Source, Windows OS [Experimental]

  1. Download and install Andaconda for Windows. In an Anaconda Prompt, navigate to your checkout of cuSignal.

  2. Create cuSignal conda environment

    conda create --name cusignal-dev

  3. Activate conda environment

    conda activate cusignal-dev

  4. Install cuSignal Core Dependencies

    conda install numpy numba scipy cudatoolkit pip
    pip install cupy-cudaXXX
    

    Where XXX is the version of the CUDA toolkit you have installed. 10.1, for example is cupy-cuda101. See the CuPy Documentation for information on getting Windows wheels for other versions of CUDA.

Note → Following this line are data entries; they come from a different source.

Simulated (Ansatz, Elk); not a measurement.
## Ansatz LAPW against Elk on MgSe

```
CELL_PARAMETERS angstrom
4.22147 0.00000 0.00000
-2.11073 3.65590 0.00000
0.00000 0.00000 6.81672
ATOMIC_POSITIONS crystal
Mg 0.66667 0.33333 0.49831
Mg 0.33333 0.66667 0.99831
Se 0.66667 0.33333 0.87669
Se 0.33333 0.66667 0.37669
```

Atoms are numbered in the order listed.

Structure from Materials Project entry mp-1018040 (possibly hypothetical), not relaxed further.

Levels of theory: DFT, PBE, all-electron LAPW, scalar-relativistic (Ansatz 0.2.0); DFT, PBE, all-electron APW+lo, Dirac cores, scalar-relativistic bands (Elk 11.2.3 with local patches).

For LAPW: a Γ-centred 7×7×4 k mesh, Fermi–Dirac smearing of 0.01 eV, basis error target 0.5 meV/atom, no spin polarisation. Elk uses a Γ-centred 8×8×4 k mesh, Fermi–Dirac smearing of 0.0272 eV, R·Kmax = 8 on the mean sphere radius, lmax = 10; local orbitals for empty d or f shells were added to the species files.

  5. Install cuSignal module

    cd python
    python setup.py install
    
  6. [Optional] Run tests In the cuSignal top level directory:

    pip install pytest
    pytest
    

Docker - All RAPIDS Libraries, including cuSignal

For cusignal version == 0.14:

# For CUDA 10.0
docker pull rapidsai/rapidsai:cuda10.0-runtime-ubuntu18.04
docker run --gpus all --rm -it -p 8888:8888 -p 8787:8787 -p 8786:8786 \
    rapidsai/rapidsai:cuda10.0-runtime-ubuntu18.04

For the nightly version of cusignal

docker pull rapidsai/rapidsai-nightly:cuda10.0-runtime-ubuntu18.04
docker run --gpus all --rm -it -p 8888:8888 -p 8787:8787 -p 8786:8786 \
    rapidsai/rapidsai-nightly:cuda10.0-runtime-ubuntu18.04

Please see the RAPIDS Release Selector for more information on supported Python, Linux, and CUDA versions.

Optional Dependencies

  • nvidia-docker if using Docker
  • RTL-SDR or other SDR Driver/Packaging. Find more information and follow the instructions for setup here. We have also tested cuSignal integration with SoapySDR

Benchmarking

cuSignal uses pytest-benchmark to compare performance between CPU and GPU signal processing implementations. To run cuSignal's benchmark suite, navigate to the topmost python directory ($CUSIGNAL_HOME/python) and run:

pytest --benchmark-only

As with the standard pytest tool, the user can use the -v and -k flags for verbose mode and to select a specifc benchmark to run. When intrepreting the output, we recommend comparing the minimum execution time reported.

Contributing Guide

Review the CONTRIBUTING.md file for information on how to contribute code and issues to the project.